Written by ITWeb Informatica
Neotel is changing the way South Africans connect.
BEING FIRST AND BEING BEST
Being first and being best was the philosophy that inspired the shareholders of Neotel to launch South Africa’s first converged communications network operator on the 31st of August 2006.
They did not want to be just another low-cost provider of the same old services. “When Neotel does something, it’s always with the intention of leading the market in terms of timing and quality. This philosophy is applied to every new product Neotel launches,” says Dr Angus Hay, Neotel’s chief technology officer. Initially, the brand was limited to the wholesale market – servicing other telcos and largely flying under the radar as far as the man in the street was concerned. The wholesale business was followed by the enterprise business launched in November of 2007.
“The market needed a radical shift, so instead of just competing we decided to develop a new landscape and force our competition to follow us into that market,” he explains. “Before November 2007, nobody was claiming to have a new generation or converged network – now they all do,” Dr Hay quips. “Whether it’s the technology we employ or the services we offer, we always try to launch first. We aim to help our customers reduce the cost of doing business by enhancing their operational efficiencies using advanced communications technologies.”
ENTERPRISE BUSINESS BOOM
It seems the philosophy has paid dividends. Dr Hay says Neotel was first to market in terms of just about every aspect of its enterprise offering. Since Neotel is not publicly traded, Dr Hay reveals only tantalising estimates when it comes to revenue figures. “When we started the enterprise business in 2007 our revenue was in the tens of millions – relatively small. The end of 2008, our first full year as a trading entity, saw us crossing the billion rand threshold,” he says.
BIG GROWTH – BIG CHALLENGES
This rapid growth comes with enormous operational challenges. One of the biggest is building a network. “Network construction is expensive, and comes with significant environmental concerns,” he explains. Crossing streets and getting appropriate approvals from local authorities takes time and effort.”

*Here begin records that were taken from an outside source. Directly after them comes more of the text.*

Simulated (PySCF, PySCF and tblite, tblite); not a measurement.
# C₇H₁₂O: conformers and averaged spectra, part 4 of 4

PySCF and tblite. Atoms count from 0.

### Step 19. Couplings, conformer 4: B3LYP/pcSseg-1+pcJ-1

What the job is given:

Then there are the challenges of servicing the customers you acquire, implementing the billing and financial systems you need to raise an invoice. “An order book is meaningless until you raise an invoice, but we’ve definitely succeeded,” he says. “We are now almost halfway into the current financial year and we have an annuity base that makes us the largest enterprise telecoms business in the country outside of Telkom – larger than all other ISPs and VANS.”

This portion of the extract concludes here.